The following images are a few samples from this weekend. I will post more pictures and observations in the coming days, including examples of a disconcerting banding effect with the A7R raw files processed in Lightroom 5.3 RC.


Real world Panasonic GH3 and the Lumix G X Vario 35-100mm F2.8

Jan 27, 2013

I have spent over two weeks shooting with the GH3 alongside my other cameras in Cuba and must say that I’m pleasantly surprised by how useful it turned out to be for this type of travel photography.

The region I visited had a diverse geography, ranging from a busy city (Santiago), beaches, to a wet tropical climate in the mountains. The camera was tested in the city, farm villages and tropical forests.

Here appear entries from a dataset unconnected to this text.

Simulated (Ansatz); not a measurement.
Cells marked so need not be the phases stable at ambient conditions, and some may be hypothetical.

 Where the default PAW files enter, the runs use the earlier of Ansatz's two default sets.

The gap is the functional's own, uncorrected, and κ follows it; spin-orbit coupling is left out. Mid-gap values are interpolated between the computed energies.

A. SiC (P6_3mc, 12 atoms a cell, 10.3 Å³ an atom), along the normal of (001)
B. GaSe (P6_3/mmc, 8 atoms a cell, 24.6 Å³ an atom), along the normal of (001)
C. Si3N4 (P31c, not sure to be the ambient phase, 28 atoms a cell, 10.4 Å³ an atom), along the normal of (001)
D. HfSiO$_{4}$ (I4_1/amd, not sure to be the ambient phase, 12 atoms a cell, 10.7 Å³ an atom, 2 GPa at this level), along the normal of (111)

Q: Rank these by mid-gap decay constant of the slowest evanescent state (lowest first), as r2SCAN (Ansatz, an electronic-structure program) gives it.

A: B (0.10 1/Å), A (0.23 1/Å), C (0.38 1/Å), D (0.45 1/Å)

The two other cameras I had with me were the Sigma DP2 Merrill and the Pentax 645D which is my go to camera for photographing landscapes. If I had to sum it up, the GH3 coupled with the Lumix G X Vario 35-100mm F2.8 outpaced both the Pentax and Merrill in the versatility department.

This camera and lens combination is very responsive, comfortable to use and easy to hold for many hours at a time. While I would like a sensor beyond the 16 megapixels, travel photography or journalism does not necessarily require much more resolution.

Shooting in Santiago was very chaotic. The car traffic, fast moving people and extreme heat all added up to a place no big or slow camera is very well suited for. While it can be done (and I have tried) the DP2 Merrill turned out to be a little limiting when a good moment presented itself. Due to it’s fixed lens and slow response I missed some potentially interesting shots.

The Pentax 645D on the other hand is simply to large to put up with for 8+ hours in a busy city and likes to attract attention. I have put up with it many times and still continue to do so because of the image quality rewards it provides, but at the end of the day missing to many shots or scaring people away with it’s imposing form factor can be frustrating.

I have found the GH3 to be a very reasonable replacement for something like a full frame Nikon D4 which in fact is not much lighter or smaller than the Pentax. Sure the D4 is more suited for sports and wildlife, but a 70-200 lens on a full frame body is a huge beast to carry around all day and attracts just as much attention as the 645D. I have encountered a photographer shooting with a D800 with the additional grip and the camera looked just as imposing.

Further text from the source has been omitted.